In addition, they may not be used as a field in a linearisation type. This is what I would like to do, using plus defined in Predef.gf:
concrete ArithmEng of Arithm =
open Predef, SymbolicEng, SyntaxEng, ParadigmsEng in
lincat
Prop = S ;
Nat = {s : NP ; n : Int} ;
lin
Zero = mkNat 0 ;
Succ nat = let n' : Int = Predef.plus nat.n 1 in mkNat n' ;
Even nat = mkS (mkCl nat.s (mkA "even")) ;
And p q = mkS and_Conj p q ;
oper
mkNat : Int -> Nat ;
mkNat int = lin Nat {s = symb int ; n = int} ;
} ;
But of course, this does not work: I get the error "linearization type field cannot be Int".
Maybe the right answer to my question is to use another programming language, but I am curious, because this example is left as an exercise to the reader in the GF book, so I would expect it to be solvable.

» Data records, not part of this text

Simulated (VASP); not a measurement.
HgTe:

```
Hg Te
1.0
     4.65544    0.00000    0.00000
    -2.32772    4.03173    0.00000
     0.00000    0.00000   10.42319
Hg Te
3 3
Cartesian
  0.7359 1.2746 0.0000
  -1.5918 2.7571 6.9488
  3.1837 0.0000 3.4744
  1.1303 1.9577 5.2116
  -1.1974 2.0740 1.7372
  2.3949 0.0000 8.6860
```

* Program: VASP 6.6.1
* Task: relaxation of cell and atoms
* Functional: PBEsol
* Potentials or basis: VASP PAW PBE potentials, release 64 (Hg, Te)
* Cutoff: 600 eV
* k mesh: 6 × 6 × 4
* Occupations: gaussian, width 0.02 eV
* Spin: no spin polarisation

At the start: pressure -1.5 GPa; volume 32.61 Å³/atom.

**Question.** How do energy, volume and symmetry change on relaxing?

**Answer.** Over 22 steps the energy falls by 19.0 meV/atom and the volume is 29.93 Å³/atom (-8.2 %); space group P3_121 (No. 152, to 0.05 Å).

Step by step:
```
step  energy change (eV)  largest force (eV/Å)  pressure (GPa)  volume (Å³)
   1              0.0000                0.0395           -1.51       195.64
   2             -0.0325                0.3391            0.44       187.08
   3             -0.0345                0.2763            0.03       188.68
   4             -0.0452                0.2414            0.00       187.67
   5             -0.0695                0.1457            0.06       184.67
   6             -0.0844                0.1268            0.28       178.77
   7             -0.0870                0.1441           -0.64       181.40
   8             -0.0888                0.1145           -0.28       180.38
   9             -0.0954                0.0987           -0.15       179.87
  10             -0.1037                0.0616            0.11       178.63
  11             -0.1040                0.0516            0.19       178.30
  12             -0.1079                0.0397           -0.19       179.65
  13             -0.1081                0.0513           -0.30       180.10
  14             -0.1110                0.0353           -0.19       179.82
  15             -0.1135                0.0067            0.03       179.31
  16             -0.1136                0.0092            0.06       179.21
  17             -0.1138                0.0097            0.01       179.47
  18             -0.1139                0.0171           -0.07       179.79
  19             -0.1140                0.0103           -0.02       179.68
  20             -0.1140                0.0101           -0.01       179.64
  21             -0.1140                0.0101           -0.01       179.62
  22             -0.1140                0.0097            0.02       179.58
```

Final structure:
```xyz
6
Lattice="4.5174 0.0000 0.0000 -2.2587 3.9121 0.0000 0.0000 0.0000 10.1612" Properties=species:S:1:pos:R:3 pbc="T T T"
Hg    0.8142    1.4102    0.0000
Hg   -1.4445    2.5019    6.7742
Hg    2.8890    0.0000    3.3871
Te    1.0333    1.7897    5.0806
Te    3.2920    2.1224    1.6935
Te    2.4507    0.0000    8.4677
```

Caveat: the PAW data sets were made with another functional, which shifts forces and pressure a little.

I can write a unary solution, using the category Digits from Numeral.gf:
concrete ArithmEng of Arithm =
open SyntaxEng, ParadigmsEng, NumeralEng, SymbolicEng, Prelude in {
lincat
Prop = S ;
Nat = {s : NP ; d : Digits ; isZero : Bool} ;
lin
Zero = {s = mkNP (mkN "zero") ; d = IDig D_0 ; isZero = True} ;
Succ nat = case nat.isZero of {
True => mkNat (IDig D_1) ;
False => mkNat (IIDig D_1 nat.d) } ;
Even nat = mkS (mkCl nat.s (mkA "even")) ;
And p q = mkS and_Conj p q ;
oper
mkNat : Digits -> Nat ;
mkNat digs = lin Nat {s = symb (mkN "number") digs ; d = digs ; isZero = False} ;
} ;
This produces the following results:
Arithm> l -bind Even Zero
zero is even
0 msec
Arithm> l -bind Even (Succ Zero)
number 1 is even
0 msec
Arithm> l -bind Even (Succ (Succ (Succ Zero)))
number 111 is even
This is of course a possible answer, but I suspect this is not the way the exercise was intended to be solved. So I wonder if I'm missing something, or if the GF language used to support more operations on Ints?
A possible, but still rather unsatisfactory answer, is to use the parameter Ints n for any natural number n.
Notice the difference:
Int is a literal type, just like String and Float.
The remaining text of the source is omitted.